Showing posts with label tusk talk. Show all posts
Showing posts with label tusk talk. Show all posts

Friday, May 21, 2010

Tusk Talk: Warthog Round Up

A while back I did a little post about boars. Now at that time I didn't get too much into warthogs. Warthogs are exponentially more bad ass than boars being as they have tusks. Tusks make everything better.

Now if my life here comes to an end and I have to be reincarnated into the Suidae family I would do everything in my power to make myself a warthog. I imagine it would be something like this...


I spend my days roaming about the open grasslands of Africa in search of roots or grubs or such. Each afternoon I find a nice little watering hole where I drink and wash the dust from my tusks, however I usually prefer to have them coated in dirt and grim to deter poachers from making me into a mini grand piano.
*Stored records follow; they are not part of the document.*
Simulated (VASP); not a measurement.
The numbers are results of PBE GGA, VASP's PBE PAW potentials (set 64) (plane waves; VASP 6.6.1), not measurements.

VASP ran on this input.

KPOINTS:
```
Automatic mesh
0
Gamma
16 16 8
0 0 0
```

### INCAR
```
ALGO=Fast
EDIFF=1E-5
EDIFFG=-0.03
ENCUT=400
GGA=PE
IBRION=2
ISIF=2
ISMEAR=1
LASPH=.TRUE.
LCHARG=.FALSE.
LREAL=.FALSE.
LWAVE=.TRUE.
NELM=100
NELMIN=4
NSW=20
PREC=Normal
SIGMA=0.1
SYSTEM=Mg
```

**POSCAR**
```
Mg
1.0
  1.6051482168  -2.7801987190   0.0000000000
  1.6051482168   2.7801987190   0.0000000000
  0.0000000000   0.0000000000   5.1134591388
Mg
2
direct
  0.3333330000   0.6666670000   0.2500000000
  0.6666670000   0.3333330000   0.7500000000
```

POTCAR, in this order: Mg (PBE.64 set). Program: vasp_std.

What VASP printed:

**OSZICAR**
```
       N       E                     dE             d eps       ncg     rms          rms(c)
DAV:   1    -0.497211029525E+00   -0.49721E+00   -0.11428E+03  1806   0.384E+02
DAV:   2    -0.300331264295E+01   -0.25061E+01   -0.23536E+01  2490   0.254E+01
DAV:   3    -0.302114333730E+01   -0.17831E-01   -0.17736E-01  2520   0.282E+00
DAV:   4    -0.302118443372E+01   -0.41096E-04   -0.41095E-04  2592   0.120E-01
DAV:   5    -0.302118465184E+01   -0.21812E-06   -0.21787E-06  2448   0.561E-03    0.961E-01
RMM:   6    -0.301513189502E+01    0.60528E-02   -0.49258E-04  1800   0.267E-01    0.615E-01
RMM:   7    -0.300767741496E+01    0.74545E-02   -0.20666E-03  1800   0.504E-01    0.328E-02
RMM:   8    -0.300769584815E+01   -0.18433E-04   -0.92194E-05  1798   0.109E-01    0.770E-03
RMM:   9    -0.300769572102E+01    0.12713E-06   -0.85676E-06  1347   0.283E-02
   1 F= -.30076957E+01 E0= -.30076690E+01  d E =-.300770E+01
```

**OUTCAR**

The ground is scalding hot and I have to find some refuge. I think about digging a burrow, but that sounds like a lot of work and with the risk of heat exhaustion very real I decide to forgo the work for a little thievery. There is an aardvark no far away who seems to have spent the whole morning preparing his own burrow. I circle around for a few minutes, sizing up my potential foe. He seems like a pussy. I'm sure I could take him. Then I notice the children. He's a she!!! I realize what a bad idea this is and take off in search of an easier fight.

I find a shady little area just off the savanna to rest for a spell. Then suddenly out of nowhere a lion shows up. The snarling beast thinks of me as an easy target, little does he know that my tusks are buried only an inch deep. He moves in for the kill only to find that when he's inches from my jugular I'm ready to defend myself. I lunge towards the feline, my ivory tusks gleaming in the sun, and immediately take out his left eye. The cat is taken back a little bit, but not out entirely. He circles me once more and tries to come from behind. I'm not having any of it and take out his right eye with one well timed turn of the neck. He's blinded and lying in pain. I consider having mercy on my opponent, killing him now to end his suffering, not a chance. I casually trot away, leaving the lion to the vultures.

The battle leaves me tired and I have to find a drink. I roll up to the local watering hole and have a wonderful conversation with a Giraffe named Melba. After getting through all the standard small talk I find that she had a child not long ago who was an unfortunate victim of a lion attack. She describes the attacker to me and as it turns out it was the very same lion I'd just seriously wounded. I agree to show her where I left him.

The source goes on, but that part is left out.